Note: Proto-Germanic * from Proto-Indo-European *gʷʰ has undergone further changes of various sorts. After *n it was preserved as *, but later changed to *g in West Germanic. Following vowels, it seems to have become *w, presumably through a fricative stage *ɣʷ. Word-initially, the most plausible reflex is a labiovelar stop * at first, but the further development is unclear. In that position, it became either *w, *g or *b during late Proto-Germanic. The regular reflex before *u would likely have been *g, due to loss of the labial element before a labial vowel. Perhaps the usual reflex was *b (as suggested by the connection of bid < *bidjana- and Old Irish guidid), but *w appears in certain cases (possibly through dissimilation when another labial consonant followed?), such as in warm and wife (provided that the proposed explanations are correct). Apparently, Proto-Germanic * voiced by Verner's law fell together with this sound and developed identically, compare the words for 'she-wolf': from Middle High German wülbe and Old Norse ylgr, one can reconstruct Proto-Germanic nominative singular *wulbī, genitive singular *wulgijōz, from earlier *wulgʷī, *wulgʷijōz.

This is strikingly regular. Each phase involves one single change which applies equally to the labials (p, b, bʰ, f) and their equivalent dentals (t, d, dʰ, þ), velars (k, g, gʰ, h) and rounded velars (kʷ, gʷ, gʷʰ, hʷ). The first phase left the phoneme repertoire of the language without voiceless stops, the second phase filled this gap but created a new one, and so on until the chain had run its course.

Exceptions

There are three main systematic exceptions.

1. The voiceless stops did not become fricatives if they were preceded by *s (itself a fricative).

Non-Germanic examples Change Germanic examples
Latin: spuere, Lithuanian: spjáuti *sp English: spew, West Frisian: spije, Dutch: spuwen, German: speien, Danish, Norwegian, Swedish: spy, Icelandic: spýja, Faroese: spýggja, Gothic: speiwan
Latin: stāre, Irish: stad, Sanskrit: sta, Russian: стать (stat'), Lithuanian: stoti, Persian: ايستادن (istâdan) *st English: stand, Icelandic, Faroese, Norwegian: standa, Gothic: standan; West Frisian: stean, Dutch: staan, German: stehen, Danish, Swedish: stå
Lithuanian: skurdus *sk English: short, Old High German: scurz, Icelandic: skorta
Irish: scéal *skʷ English: scold, Icelandic: skáld, Norwegian: skald; West Frisian: skelle, Dutch: schelden, German: schelten
Note:
  • Some linguists dispute the origin of the word "scold", but Julius Pokorny among others proposed *skwetlo as the assumed root.
  • Dutch has *k → *h (ch) even after *s, though this is a separate development.

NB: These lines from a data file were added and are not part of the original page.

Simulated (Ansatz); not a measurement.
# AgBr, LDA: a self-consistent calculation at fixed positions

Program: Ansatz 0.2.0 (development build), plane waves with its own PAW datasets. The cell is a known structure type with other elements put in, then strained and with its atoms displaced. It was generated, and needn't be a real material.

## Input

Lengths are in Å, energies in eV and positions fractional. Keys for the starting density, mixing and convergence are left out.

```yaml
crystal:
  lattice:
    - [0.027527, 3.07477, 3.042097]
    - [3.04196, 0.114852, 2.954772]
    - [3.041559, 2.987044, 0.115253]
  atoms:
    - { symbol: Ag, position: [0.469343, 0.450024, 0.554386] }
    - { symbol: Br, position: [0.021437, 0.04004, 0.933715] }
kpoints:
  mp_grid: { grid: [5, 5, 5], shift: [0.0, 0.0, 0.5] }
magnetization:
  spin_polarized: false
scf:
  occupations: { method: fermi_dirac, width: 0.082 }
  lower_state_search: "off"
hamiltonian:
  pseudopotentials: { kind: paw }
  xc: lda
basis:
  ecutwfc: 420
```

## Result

2. The voiceless stop *t did not become a fricative if preceded by another stop, but the preceding stop was generally devoiced and then fricativised. This also happened to stops before *s, but that sound was not affected by Grimm's law.

Combined with the previous exception it is therefore most convenient to say that in a series of two obstruents, the second does not become a fricative but the first does. This is sometimes treated separately under the heading Germanic spirant law:

Non-Germanic examples Change Germanic examples
Ancient Greek: κλέπτης (kleptēs), Old Prussian: au-klipts "hidden" *pt→ft Gothic: hliftus "thief"
Latin: atta, Greek: ἄττα (átta) *tt→tt Old High German: atto, Gothic: atta "father"
Ancient Greek: οκτώ (oktō), Irish: ocht, Latin: octō *kt→ht English: eight, West Frisian, Dutch, German: acht, Gothic: ahtáu, Icelandic: átta (pronounced [ˈauhta])
Irish: anocht, Latin: nox, noct-, Greek: νύξ, νυκτ- (núks, nukt-), Sanskrit: नक्तम् (naktam), Lithuanian: naktis, Hittite (genitive): nekuz (pronounced /nekʷts/) *kʷt→ht English: night, West Frisian, Dutch, German: nacht, Gothic: nahts, Icelandic: nótt (pronounced [ˈnouht])

Note: Icelandic nótt comes from Proto-Germanic *naht-, with the /ht/ regularly becoming /tt/, which was originally pronounced [tː] before pre-aspirating. Thus, the [h] of the modern Icelandic form is not a direct descendant of ancient /h/ The same ancestry holds for the /tt/ of Icelandic átta as well

3. The most recalcitrant set of apparent exceptions to Grimm's law, which defied linguists for a few decades, eventually received explanation from the Danish linguist Karl Verner (see the article on Verner's law for details). (This is not necessarily an actual exception: the traditional dating of Verner's Law occurring after Grimm's would mean that the consonants affected did undergo Grimm's law, and were only changed later.)

Correspondences to PIE

The Germanic "sound laws", combined with regular changes reconstructed for other Indo-European languages, allow one to define the expected sound correspondences between different branches of the family. For example, Germanic (word-initial) *b- corresponds regularly to Latin *f-, Greek pʰ-, Sanskrit bʰ-, Slavic, Baltic or Celtic b-, etc., while Germanic *f- corresponds to Latin, Greek, Sanskrit, Slavic and Baltic p- and to zero (no initial consonant) in Celtic. The former set goes back to PIE *bʰ- (faithfully reflected in Sanskrit and modified in various ways elsewhere), and the latter set to PIE *p- (shifted in Germanic, lost in Celtic, but preserved in the other groups mentioned here).